After acquiring a degree in industrial engineering, Axel Van Den Bossche entered the world of entrepreneurship in 1987. He and his brother Serge took over their mother’s flower shop together and rechristened it Serax, a name coined by combining the first few letters of their names. In 1992 their cousin Frank Lambert joined the team and 25 years after the start of the business, Serge retired from the company. Thirty years later, Serax is internationally renowned for its 4,000-plus affordable design products in interior design, tableware, lighting and of course flower pots. The company has experienced significant growth, both through product expansion and through the acquisition of labels.
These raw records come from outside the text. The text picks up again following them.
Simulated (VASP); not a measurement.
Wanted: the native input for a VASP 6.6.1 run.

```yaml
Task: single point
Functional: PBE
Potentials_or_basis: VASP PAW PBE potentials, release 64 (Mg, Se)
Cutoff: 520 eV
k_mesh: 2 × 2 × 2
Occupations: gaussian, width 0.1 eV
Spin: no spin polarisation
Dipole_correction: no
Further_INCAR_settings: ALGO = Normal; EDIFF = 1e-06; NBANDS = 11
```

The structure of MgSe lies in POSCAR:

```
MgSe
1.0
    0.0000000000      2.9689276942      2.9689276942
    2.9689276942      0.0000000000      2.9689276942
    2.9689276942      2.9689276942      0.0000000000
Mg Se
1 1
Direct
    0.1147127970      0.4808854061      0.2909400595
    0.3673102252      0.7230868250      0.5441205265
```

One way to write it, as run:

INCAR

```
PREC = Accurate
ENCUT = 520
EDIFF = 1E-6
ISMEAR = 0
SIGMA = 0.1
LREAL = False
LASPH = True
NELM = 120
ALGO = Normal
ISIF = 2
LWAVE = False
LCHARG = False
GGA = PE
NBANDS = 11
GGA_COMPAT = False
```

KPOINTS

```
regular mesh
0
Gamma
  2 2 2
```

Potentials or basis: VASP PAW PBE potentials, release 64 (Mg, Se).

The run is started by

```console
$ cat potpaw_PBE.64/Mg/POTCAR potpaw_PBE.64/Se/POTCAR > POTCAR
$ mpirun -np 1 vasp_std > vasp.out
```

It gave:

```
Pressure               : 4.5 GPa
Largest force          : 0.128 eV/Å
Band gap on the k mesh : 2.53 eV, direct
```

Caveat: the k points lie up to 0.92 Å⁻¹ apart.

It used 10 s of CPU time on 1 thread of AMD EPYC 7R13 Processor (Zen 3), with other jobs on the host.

CEO Axel Van Den Bossche of Serax © Bart Kiggen

“The fact that Serax is now active in various sectors is the result of a string of chance events that developed organically. But that’s something you should be ready for as a company. First and foremost, you have to be strong enough in your current field. You’ve also got to have your processes settled and under control, your marketing systematised, and your after-sales service needs to be resolved within 24 hours. Your whole company has to operate seamlessly, and in reality, it even has to outperform all the rest. At that point you can see if you have the financial clout to be active in new areas.”

“As an entrepreneur you have to realise new projects to increase your turnover and generate profits, so that you can invest those profits in new projects.”

“Sometimes things go wrong and that’s a shame. The bigger you get, the bigger the mistakes get. However, you can limit the impact of those mistakes by not taking too many overly big risks, getting a constant stream of feedback and comments from people and questioning everything you do.”

From the collection of Serax © Bart Kiggen

“We already have a few mergers and acquisitions behind us, and these have always been partnerships that developed organically. As a result of my passion for the subject, I speak frequently with other labels and designers. You meet up, you get to know each other, and if things click, you discuss possibilities of working together.”

“Partnerships are born out of a shared desire and passion to do things.”

“We were on the lookout and they were prepared to sell. It’s that simple. We then buy up the stock and the production and we incorporate the marketing, management and sales in our own management. However, the label itself continues to operate as a separate brand, and the designers stay on board as well. In this way, the company that we take over keeps its individuality, but can grow faster under our Serax umbrella.”

“These possibilities are also only available if your own label is up and running well. Mergers and acquisitions are investments, in terms of both time and money. If your company structure is in place and your company can operate on its own, then you have the capacity to free up those resources.”

Muller Van Severen for Valerie Objects

Muller Van Severen for Valerie Objects

Muller Van Severen for Valerie Objects

Muller Van Severen for Valerie Objects

“In a merger or acquisition, it is however important that you take your image and perception into account. That means some thought also needs to go into this. Our new ‘Valerie Objects’ brand is a partnership between ourselves and Veerle Wenes from the Valerie Traan gallery, and is positioned completely differently to Serax. With it we are focusing on the high-end market by working with high-end designers. There are only ten shops in Belgium that include these products in their range. That really does not belong in the Serax label.”

“Not everyone wants to associate with Serax. That’s why we have multiple brands.”

“However, that does not mean that a takeover within the same market isn’t worth thinking about. The ‘Janssen and Co’ and ‘Colect’ collections fit within the same market as Serax and therefore form a nice complement to our own collections. They do continue to exist as a separate label, but are able to grow more quickly as a result of our involvement. We provide additional expertise, an international market, marketing and production support and increased financial security. For us, it is an extra addition to our range, but under a different label. It’s a win-win.”